Cash or Annuity?
Lottery jackpot winners have the choice of taking the full prize in 30 payments over 29 years (the first instalment is paid immediately), or accepting a reduced cash lump sum.
The advertised jackpot value shows how much the jackpot would be worth with 29 years of interest from investments the lottery operator makes.
The option of accepting annual payments is called an annuity.
The cash lump sum option is lower because it represents the amount of money available in the jackpot fund from ticket sales at the time of the draw. In theory, if you invested the cash lump sum for 29 years, you would end up with the advertised jackpot amount.
For example, when Mavis Wanczyk of Massachusetts won the Powerball jackpot in August 2017, she was given the choice between collecting $758.7 million over 29 years, or $480.5 million right away. She accepted the cash option.
The value of the annual annuity payment is graded to grow by 5 percent each year to compensate for cost of living increases. Payments are guaranteed to the player by the U.S. government, even if the securities in which the lottery invests do not yield the expected return.
The vast majority of winners accept the cash payment, with some believing they can gain a bigger return than the lottery on investments and others simply preferring to become fabulously wealthy right away. However, some see the annuity payment as being a more sensible choice, since it guarantees an income for 29 years.
With regards to taxes, they are only payable on income earned in a given tax year. Therefore, winners who choose to receive their prize as a cash lump sum will pay taxes a single time on that payout. However, you will still need to pay taxes on income you receive from the sum in the future.
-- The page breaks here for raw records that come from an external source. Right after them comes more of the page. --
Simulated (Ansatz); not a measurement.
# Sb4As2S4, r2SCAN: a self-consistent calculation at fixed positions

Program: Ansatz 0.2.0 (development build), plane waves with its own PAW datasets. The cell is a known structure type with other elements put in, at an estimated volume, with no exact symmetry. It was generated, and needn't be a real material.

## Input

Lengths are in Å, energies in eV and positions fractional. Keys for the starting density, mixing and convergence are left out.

Winners who choose the annuity payout option (annual payments over 29 years) pay taxes on each annual payment. The tax rate depends on the value of each payment.
Can a Lottery Annuity be inherited?
If you die with a lottery annuity, the exact procedure will depend on the specific rules of the lottery that you won. However, generally the answer is ‘yes’; annuity payments will continue after someone dies.
Some lotteries will pay a lump sum into the estate of the deceased, but others will just continue to pay the annuity payments as if nothing had happened.